Archbishop Rowan Williams chaired a public forum about environmental change at the ACC meeting. (The story from the Anglican Communion News Service – worth reading in its entirety -- is available here.)   The Archbishop said that “running out of a world to live in is a mark of our unfaithfulness”, and made it clear that environmental issues are moral issues for Christians, and not “a secular fuss imported into the church”. Archbishop Thabo Makgoba of Southern Africa said “This is not a social problem, it is not an economic problem, it is not an environmental problem, it is a moral problem and it needs a moral response.” 

Something else Archbishop Thabo said resonates with the resolution entitled The Least of These that we passed at our Annual Council. This is the resolution that asks all committees, commissions, and parishes to prayerfully include as part of every meeting in calendar year 2013 the following agenda item: “How will what we are doing here affect or involve people living in poverty?” Our impact on the environment needs to be included in our reflections on this question.

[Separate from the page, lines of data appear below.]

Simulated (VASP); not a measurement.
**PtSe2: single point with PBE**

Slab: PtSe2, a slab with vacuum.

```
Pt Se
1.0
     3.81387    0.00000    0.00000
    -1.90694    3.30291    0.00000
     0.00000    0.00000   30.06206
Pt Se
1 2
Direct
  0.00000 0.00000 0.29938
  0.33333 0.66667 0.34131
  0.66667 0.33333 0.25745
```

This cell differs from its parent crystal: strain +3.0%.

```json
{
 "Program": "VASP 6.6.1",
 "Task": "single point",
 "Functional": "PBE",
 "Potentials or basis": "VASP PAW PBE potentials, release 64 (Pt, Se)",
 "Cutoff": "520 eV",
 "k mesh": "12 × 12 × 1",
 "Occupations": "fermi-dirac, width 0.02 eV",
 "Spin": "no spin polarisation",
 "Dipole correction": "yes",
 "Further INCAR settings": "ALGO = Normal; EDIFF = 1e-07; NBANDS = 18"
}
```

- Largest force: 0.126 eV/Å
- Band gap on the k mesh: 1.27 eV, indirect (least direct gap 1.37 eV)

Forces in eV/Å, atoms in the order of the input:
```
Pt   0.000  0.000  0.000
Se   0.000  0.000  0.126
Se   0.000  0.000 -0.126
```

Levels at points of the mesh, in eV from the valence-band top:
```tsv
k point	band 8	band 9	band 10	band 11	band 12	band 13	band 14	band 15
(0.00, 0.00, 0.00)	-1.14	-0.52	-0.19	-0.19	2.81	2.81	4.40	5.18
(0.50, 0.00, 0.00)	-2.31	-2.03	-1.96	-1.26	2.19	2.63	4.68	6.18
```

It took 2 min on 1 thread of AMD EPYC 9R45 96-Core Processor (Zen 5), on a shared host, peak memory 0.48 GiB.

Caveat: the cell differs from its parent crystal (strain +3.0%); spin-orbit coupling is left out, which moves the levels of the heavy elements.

Thinking about environmental change and the underlying issues of water, food, and energy, Archbishop Thabo asked a similar set of questions around what we do in the Eucharist. According to the report, he asked:

“When you are receiving Communion, have you stopped to think about the water that we use to mix with the wine? Where has it come from? How clean is that water? Have you stopped to think about...those who do not have access to basic and of the resultant illnesses that go with poor sanitation and water? When you receive...wafers, have you spared a thought for those who do not have food?

“During the service, out of the small chalice, you are all able to share. Have you not thought that you could replicate that, that there is a plenty in the world and no need for others to suffer?”







Thursday, September 27, 2012

News for the Poor


[Jesus] stood up to read, and the scroll of the prophet Isaiah was given to him. He unrolled the scroll and found the place where it was written:
‘The Spirit of the Lord is upon me,
   because he has anointed me
     to bring good news to the poor.
He has sent me to proclaim release to the captives
   and recovery of sight to the blind,
     to let the oppressed go free,
to proclaim the year of the Lord’s favour.’
And he rolled up the scroll, gave it back to the attendant, and sat down. The eyes of all in the synagogue were fixed on him. Then he began to say to them, ‘Today this scripture has been fulfilled in your hearing.’ (Luke 4:16b-21)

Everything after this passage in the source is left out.